Quote Originally Posted by JMA View Post
Laird/Pursely were told there was a 10-15 percent chance the POWs were still there while according to Train, he and Moorer knew the camp was empty. Yet despite this the raid went ahead.
While you have the luxury to discount reasons other than the PWs if you wish, the decision makers at the time did not.
This comment on Vanderbroucke? Because he doesn't produce what you wanted you got to put the boot into him too? Very Sad.
He did not "put the boot into him..." He disclosed a salient fact about his bias which any prudent person would consider in arriving at a judgement.

There's a lot of that bias stuff going around, though it is exposed rather than disclosed...

Your sweeping lack of knowledge of how US foreign and military policy are crafted -- bad choice of words there, perhaps 'clumsily assembled' is better -- is yet again noted. You are of course entitled to that lack of knowledge and even to flaunt it as you do on these little forays through fantasy land in which there are no political interferences with military operations.

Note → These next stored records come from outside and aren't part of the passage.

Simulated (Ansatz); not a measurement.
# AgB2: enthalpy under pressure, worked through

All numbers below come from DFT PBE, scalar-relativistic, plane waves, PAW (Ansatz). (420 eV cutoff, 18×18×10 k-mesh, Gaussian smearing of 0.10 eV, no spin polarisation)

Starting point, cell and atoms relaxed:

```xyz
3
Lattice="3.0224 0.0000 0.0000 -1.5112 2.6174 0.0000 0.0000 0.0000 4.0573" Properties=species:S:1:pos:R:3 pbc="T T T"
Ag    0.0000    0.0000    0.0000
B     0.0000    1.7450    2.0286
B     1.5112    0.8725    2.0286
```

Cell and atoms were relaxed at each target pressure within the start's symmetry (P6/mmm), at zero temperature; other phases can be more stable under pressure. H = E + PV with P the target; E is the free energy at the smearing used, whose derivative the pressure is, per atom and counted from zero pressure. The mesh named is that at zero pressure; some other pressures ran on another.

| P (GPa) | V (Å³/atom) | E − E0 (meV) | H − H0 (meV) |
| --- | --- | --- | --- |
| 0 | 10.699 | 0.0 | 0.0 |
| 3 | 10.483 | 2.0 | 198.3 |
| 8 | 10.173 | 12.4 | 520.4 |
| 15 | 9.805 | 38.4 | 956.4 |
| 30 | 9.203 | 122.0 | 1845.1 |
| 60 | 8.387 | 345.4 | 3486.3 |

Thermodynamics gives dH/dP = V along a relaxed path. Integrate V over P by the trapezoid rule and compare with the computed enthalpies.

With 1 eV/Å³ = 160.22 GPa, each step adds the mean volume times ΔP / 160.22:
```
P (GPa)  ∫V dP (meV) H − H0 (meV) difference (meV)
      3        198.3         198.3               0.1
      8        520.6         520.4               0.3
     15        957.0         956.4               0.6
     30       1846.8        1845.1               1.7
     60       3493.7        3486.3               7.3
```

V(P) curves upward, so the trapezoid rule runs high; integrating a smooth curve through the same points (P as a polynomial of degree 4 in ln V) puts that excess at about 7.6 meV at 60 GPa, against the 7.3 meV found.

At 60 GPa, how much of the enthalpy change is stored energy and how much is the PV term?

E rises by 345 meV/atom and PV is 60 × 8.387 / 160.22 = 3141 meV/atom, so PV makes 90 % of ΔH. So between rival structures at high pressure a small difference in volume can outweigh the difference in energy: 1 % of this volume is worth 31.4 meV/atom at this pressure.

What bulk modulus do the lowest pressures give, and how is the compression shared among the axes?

Though I again suggest if you wish to comment on US polices and actions intelligently or with the slightest degree of credibility you might work at becoming a bit more aware. That lack of knowledge is shown by this statement of yours:
It saddens me more than I can say that it is the behaviour of men at the top of the military (as in the example of the Son Tay Raid) that opens the door for the demand for civilian oversight and micromanagement of military operations.
The only sad thing in this thread is your intransigence and attempt to couch things of which you know little in terms of your own experience and denigrating the experience of others with condescension.

I suggested to you many months ago that was a mistake. It still is.

A little education is offered with faint hope it will be understood or accepted. That micromanagement of which you write began in this country during WW I. Wilson and his alter ego 'Colonel' Edward House who with no military or foreign policy experience served as Wilson's de facto national security adviser and diplomatic troubleshooter. Both of them intruded in American military affairs to an extraordinary degree during the war. They set the Stage for Franklin Roosevelt in WW II who was even more intrusive and for Lyndon Johnson who was yet again worse. So the Civilian oversight ALWAYS present in the US from 1775 forward became stifling by 1970, Nixon merely continued the interference of his predecessors . It caught up not only Son Tay, but the later Mayaguez and still later Eagle Claw -- in fact, in every US action since to include Iraq and Afghanistan, thus it still is stifling...

Having been in the US Army at the time and having known and talked to several participants as opposed to basing comments on unclassified history and articles, I'm quite certain you are wrong on Moorer's ability to halt the operation. Just that simple. While your simplistic tactical approach to the issue may seem to have some merit in your eyes, in the eyes of anyone who has the slightest idea of how the US Government works it will be seen as just that, simplistic and tactical. No matter, you can of course believe what you wish for whatever reason you wish to do so. Still, I again suggest that if you wish to comment on US policy and methods, you ought to know a bit more about the monster and the bureaucracy that feeds it.

Where is blueblood? No matter, I'll quote him:

"So what's with the holier than thou nature?"